Tom Hardy packed on 30 pounds to become villain Bane in 'The Dark Knight Rises'





The actor also fainted in the summer swelter while he filmed 

a key scene of the Christopher Nolan Batman flick






IT WASN’T all bang! bam! pow! for actor Tom Hardy while playing the hulking villain Bane in 

“The Dark Knight Rises.”

One scene still sticks in his mind.

Hardy as Bane climbed atop the Batmobile to rally a throng of escaped prisoners — and then 

promptly crumpled.

The actor, who packed on 30 pounds of muscle for the film, had fainted in the sweltering summer heat.

“I was wearing that big long gray coat and my body armor,” he told The News at Monday’s 

similarly wilting world premiere of the epic finale of Christopher Nolan’s “Dark Knight” trilogy.

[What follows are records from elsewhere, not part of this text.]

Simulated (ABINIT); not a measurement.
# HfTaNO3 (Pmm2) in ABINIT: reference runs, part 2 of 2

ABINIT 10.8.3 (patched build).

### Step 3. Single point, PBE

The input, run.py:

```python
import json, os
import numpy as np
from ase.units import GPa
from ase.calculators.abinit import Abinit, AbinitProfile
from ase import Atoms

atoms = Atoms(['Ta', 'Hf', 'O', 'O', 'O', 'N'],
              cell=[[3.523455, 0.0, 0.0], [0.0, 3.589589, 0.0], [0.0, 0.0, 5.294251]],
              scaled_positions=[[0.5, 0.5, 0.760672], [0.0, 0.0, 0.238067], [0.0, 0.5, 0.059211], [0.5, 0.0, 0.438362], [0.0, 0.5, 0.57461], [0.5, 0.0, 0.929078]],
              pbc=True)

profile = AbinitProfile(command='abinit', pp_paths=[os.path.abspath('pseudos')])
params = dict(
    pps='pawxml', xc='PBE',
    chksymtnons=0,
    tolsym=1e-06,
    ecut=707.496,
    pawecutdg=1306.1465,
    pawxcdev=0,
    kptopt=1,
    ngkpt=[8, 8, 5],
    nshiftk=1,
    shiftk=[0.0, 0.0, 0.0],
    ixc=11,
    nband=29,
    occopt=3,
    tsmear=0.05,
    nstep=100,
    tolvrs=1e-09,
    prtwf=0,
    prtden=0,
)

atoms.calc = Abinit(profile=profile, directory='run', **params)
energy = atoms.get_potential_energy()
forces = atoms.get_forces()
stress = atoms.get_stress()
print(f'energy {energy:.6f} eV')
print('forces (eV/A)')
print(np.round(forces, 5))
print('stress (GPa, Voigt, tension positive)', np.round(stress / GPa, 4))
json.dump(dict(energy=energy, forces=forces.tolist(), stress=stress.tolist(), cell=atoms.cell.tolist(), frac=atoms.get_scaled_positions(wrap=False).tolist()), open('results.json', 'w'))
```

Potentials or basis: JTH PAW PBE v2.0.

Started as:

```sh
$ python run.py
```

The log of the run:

“Not that dissimilar to today’s weather. Anyway, I passed out. I was unconscious for most of the 

afternoon.”

Other than that brief setback, however, not much has stood in Hardy’s way.

Not the physically grueling training.

Not the tight mask that was molded for his face, which Bane uses to continually pump gas to 

alleviate otherwise crippling pain.

And not the shadow of the late Heath Ledger’s Academy Award-winning performance as 

Batman’s last arch-nemesis, the Joker, in 2008’s “The Dark Knight.”

Nolan and his screenwriters, Jonathan Nolan and David Goyer, deliberately chose Bane as the 

villain because he was so strikingly different from the Joker.

While Goyer told Empire magazine that some studio execs suggested the Riddler early on, the 

filmmakers had no interest in being derivative.

Where the Joker wanted to mess with Batman’s head, Bane is trying to tear it from the 

superhero’s shoulders.

This is a villain, created by Chuck Dixon, Doug Moench and artist Graham Nolan, who rocked 

comic book fans’ worlds in his 1993 debut by breaking Batman’s back during a fight.

“Bane is the first adversary who you recognize could physically destroy Batman,” says the Dark 

Knight himself, actor Christian Bale.


Although he’s soon to be a name on the lips of millions of moviegoers, it turns out the creators 

of the comic book character originally were planning on calling him Venom — until an editor 

phoned back with some bad news.

“We were embarrassed to find out Spider-Man already had a high-profile villain named 

Venom,” says Moench. “We didn’t know. Chuck pulled thesaurus and found “Bane” was one of 

the synonyms for poison and it’s a great sounding name.”

A great sounding name for a muscular intimidator who seemed right out a Mexican wrestling 

ring. Which is unfortunately a look that doesn’t translate well onto the big screen. (Exhibit A is 

the cartoonish Bane played by Jeep Swenson, and mercifully with little screen time, in 1997’s 

“Batman & Robin.”)

Hardy’s version would be much, much different.

“The Lucha Libre mask? Nolan said ignore that, I have an idea,” says Hardy, laughing. “His 

idea was a lateral take on it, and I didn’t wear the Lucha mask and I didn’t wear the Lycra 

pants.”

With or without Lycra pants, Hardy trained relentlessly for four months to fill his costume before 

cameras started rolling on “The Dark Knight Rises.”

“Tom is one of those actors who’s a transformative actor,” says producer Emma Thomas. 

“When we were doing costume fittings for Bane, for example, he’d come in — and this is 

before he had put on much of the bulk — he would walk in and he’d look quite slim and 

slender… then he would hold his body in a different way and sort of stick his gut out, do 

something with his shoulders and suddenly you’d see exactly what it is he’s going to do.”